While 'GP50' may be stenciled on her frame, the 3031 is pure EMD GP40X, having arrived on the AT&SF roster in June of 1978 as their number 3801. At 5:00 pm on Friday, April 5th, 2024, she's at Black, Texas in charge of the afternoon westbound local out of Amarillo as a fast train of eastbound autoracks breezes past on Main Track 2.

A north wind ushers in the chill of winter and the familiar throb of four-stroke horses as they labor with eastbound tonnage at Higgins, Texas. The office is empty, as are the grain bins, and trucks no longer roll across the old Fairbanks-Morse scale. Even the ghosts have left, leaving the place to the hoot owls as they savor their nightly gourmet of field mice.

Run 8 at 507.

It's 7:58pm on May 18th, 2024, as SD70ACe 9303 charges east with containers on the drawbar at milepost 507 on the Transcon near Kingsmill, Texas.

At approximately 2:20 pm on February 26th, 2024, the Smokehouse Creek fire sparked in the dry grasses north of Stinnett, Texas. Fanned by strong west winds, the fire spread east and by the afternoon of Tuesday, February 27th had burned through 60 miles of Texas and encircled the town of Canadian, cutting off the escape routes and setting fire to the creosote ties atop BNSF's twin bridges across the Canadian River. 

At 7:20 pm on Friday, March 1st, 2024, crews are still working feverishly to repair the decking on the Main Track 2 bridge as ES44C4 6558 observes the 10-mph slow order on the newly reopened Main Track 1 as it rolls eastbound containers over the Canadian River.

After midnight, the repairs will be completed and the bridge reopened to traffic.

In the Valley of the Red Deer on a fine autumn 2023 morning, ES44DC 7786 and 9-44CW 718 roll a westbound train past placid waters near Miami, Texas. 

A bright Sunday morning down at the barn sees a trio of grimy GEs rolling westbound containers fast across the Llano Estacado near Black, Texas. May 2022.

Into the storm.

On Sunday afternoon, May 19th, 2024, an eastbound grain train rolls across the sage and grasses of Lipscomb County, Texas and slips underneath a massive thunderstorm that would spawn several tornados over Oklahoma.

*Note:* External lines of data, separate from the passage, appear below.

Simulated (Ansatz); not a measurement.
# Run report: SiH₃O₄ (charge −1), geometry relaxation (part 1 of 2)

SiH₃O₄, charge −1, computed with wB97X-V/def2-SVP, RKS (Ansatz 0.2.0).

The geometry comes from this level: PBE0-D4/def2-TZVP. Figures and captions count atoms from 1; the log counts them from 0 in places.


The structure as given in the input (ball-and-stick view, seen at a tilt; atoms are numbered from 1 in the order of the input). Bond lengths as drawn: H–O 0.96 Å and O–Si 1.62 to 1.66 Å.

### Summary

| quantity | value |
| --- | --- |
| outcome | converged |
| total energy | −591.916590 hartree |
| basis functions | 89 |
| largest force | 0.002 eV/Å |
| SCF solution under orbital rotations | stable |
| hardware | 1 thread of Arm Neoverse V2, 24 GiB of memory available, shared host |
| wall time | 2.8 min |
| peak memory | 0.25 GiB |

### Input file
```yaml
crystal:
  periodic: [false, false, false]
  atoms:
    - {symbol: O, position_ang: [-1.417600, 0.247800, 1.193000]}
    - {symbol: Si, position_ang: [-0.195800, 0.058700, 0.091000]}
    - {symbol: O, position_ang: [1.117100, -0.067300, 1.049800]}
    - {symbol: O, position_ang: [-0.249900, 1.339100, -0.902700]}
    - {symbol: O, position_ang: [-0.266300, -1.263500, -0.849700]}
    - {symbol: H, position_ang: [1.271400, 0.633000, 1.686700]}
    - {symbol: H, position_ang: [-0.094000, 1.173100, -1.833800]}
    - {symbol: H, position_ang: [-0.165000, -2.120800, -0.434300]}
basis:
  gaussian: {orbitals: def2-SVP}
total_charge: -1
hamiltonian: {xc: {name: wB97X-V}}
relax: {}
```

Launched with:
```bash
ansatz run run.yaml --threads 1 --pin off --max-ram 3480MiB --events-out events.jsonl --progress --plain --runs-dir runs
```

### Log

"...stays mainly in the Plain."

A mighty Texas thunderstorm drenches 6932 as it rolls merchandise west on the Transcon at Coburn on the afternoon of May 19th, 2024.

A shelter in the storm.

A Canadian National unit brings up the rear of a westbound unit ethanol train early on the stormy morning of June 12th, 2023 at Cuyler, Texas.

Zipping along.

On a warm 2024 winter evening, JB Hunt containers in a westbound BNSF intermodal train breeze past the landscape as they roll down Main Track 2 coming off the Canadian River bridge in Canadian, Texas.

“Now, one of these days
I’m gonna climb that mountain
Walk up there among them clouds
Where the cotton’s high
And the corn’s a-growin’
And there ain’t no fields to plow…”

It's been a long time since this brace of old Case tractors busted the sod of the High Plains around White Deer, Texas. They've given up the farm life, moved to town and picked out a plot of choice real estate near the tracks to enjoy their retirement years sipping lemonade and watching the trains speed through town, conjuring up memories of the Madame Queen and her ilk of 2-10-4s flashing their 74-inch drivers as they sped tonnage across the Texas panhandle. 

And then there were the ALco PAs roaring through, smoking up the skies with the San Francisco Chief on the drawbar.

Ahhhh.....

The good ol' days.

Where have they gone?

At 3:49 on the cloudy Sunday afternoon of January 21st, 2024, they'll just have to settle for ES44DC 7500 and SD70ACe 9067 rolling another westbound stack train in a seemingly endless procession of stack trains that speed across the Transcon, their diesel motors throbbing like a hearbeat---

The steel rails as an artery carrying the lifeblood of commerce in a never-ending flow of east-west traffic.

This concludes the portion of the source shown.